Viable Alternatives to Book Processing Charges (BPCs) | H-Net
flavoursofopenscience's bookmarks 2025-10-23
Summary:
A guest post from Feeding the Elephant: A Forum for Scholarly Communications.
Guest post by Tom Grady, Copim project co-Lead, Birkbeck, University of London.
This post is the second in a two-part series. The first installment, Bonfire of the Humanities: Publishing Challenges, Opportunities, and Open Access, was published on October 15, 2025.
In my previous post, I described the gloomy circumstances facing the Arts, Humanities, and Social Sciences and publishing in these disciplines. Though deferred in 2024, the UK OA mandate is coming in 2029, and anyone who publishes authors based at a UK HEI would be well-advised to start thinking about this now. Books take a long time to research and write; some scholars may even be working on manuscripts right now that could be in scope. And funders in Europe, Austria, Norway, the Netherlands, Ireland, Portugal, and the Wellcome Trust are all mandating OA books and chapters. More policies and mandates may be in the works elsewhere.
Publishing these books will cost money, and if the author, their department, or their library doesn’t have cash lying around for the dominant ‘pay to publish’ model, then the sector is going to need alternative ways to fund publication of OA books. This is where the work of my organization, Copim Open Book Futures project, comes in.

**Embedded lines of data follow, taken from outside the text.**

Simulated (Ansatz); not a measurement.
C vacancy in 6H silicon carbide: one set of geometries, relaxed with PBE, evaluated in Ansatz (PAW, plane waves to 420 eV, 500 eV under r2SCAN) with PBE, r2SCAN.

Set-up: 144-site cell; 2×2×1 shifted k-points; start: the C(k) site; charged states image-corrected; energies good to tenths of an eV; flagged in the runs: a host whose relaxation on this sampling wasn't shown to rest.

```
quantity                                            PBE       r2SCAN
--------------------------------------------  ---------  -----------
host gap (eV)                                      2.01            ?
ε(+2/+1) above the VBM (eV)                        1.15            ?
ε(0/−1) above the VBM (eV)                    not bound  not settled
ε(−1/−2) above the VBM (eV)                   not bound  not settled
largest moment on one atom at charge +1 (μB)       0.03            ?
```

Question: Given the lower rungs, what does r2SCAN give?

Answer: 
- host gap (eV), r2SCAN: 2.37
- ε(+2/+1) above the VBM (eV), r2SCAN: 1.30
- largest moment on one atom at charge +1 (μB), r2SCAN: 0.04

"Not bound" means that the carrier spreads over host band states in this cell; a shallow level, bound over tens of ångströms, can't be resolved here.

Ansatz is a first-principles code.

We have been developing (mandate-compliant) models that can enable OA book publishing requiring no author-facing fees, no embargoes, and no paywalls for readers. These models are based in part on the pioneering work of academic-led presses punctum books in the USA and Open Book Publishers in the UK who have been publishing OA for 10+ years through innovative collective membership revenue models. Both are now part of a growing number of publishers on the Copim-developed Open Book Collective (OBC), a platform where libraries can easily find OA presses (or presses moving towards being fully OA) and sign up to their membership schemes, supporting the presses financially without the need for per book fees. This model flips traditional publishing on its head: instead of buying books one-at-time after publication, libraries instead pay a small fee upfront and the Collective pools these fees to successfully fund the member presses’ publishing activity - all open access. OBC have several university presses on board and have applications from publishers wishing to join from Europe and the USA.
Another Copim output is Opening the Future (OtF), a mechanism tailored for ‘traditional’ publishers to shift toward OA while maintaining financial stability. It is based on low-cost library subscriptions to publishers’ closed backlist titles: those ‘backlist’ books are still relevant titles, still available for normal purchase, but are just not part of a publisher's new or forthcoming ‘frontlist’ books. Subscribing members pay for access to packages of (closed, non-OA) backlist e-books hosted by non-profit Project MUSE, which is a pretty standard arrangement for libraries acquiring bundles of content. But the innovation here is that their fees go towards only publishing new, frontlist books in open access e-format. So special access to closed content is used as a sort of lever, to fund new open access content. The more libraries Opening the Future has on board, the more books the publisher can flip to OA, and it’s low risk too: presses continue publishing as normal until the ‘pot’ has grown sufficiently to cover their costs for the next frontlist title in their pipeline, at which point it gets published OA. Then they wait for the pot to build again and so on. The program is freely available to implement by any publisher with a closed (or partially closed) backlist.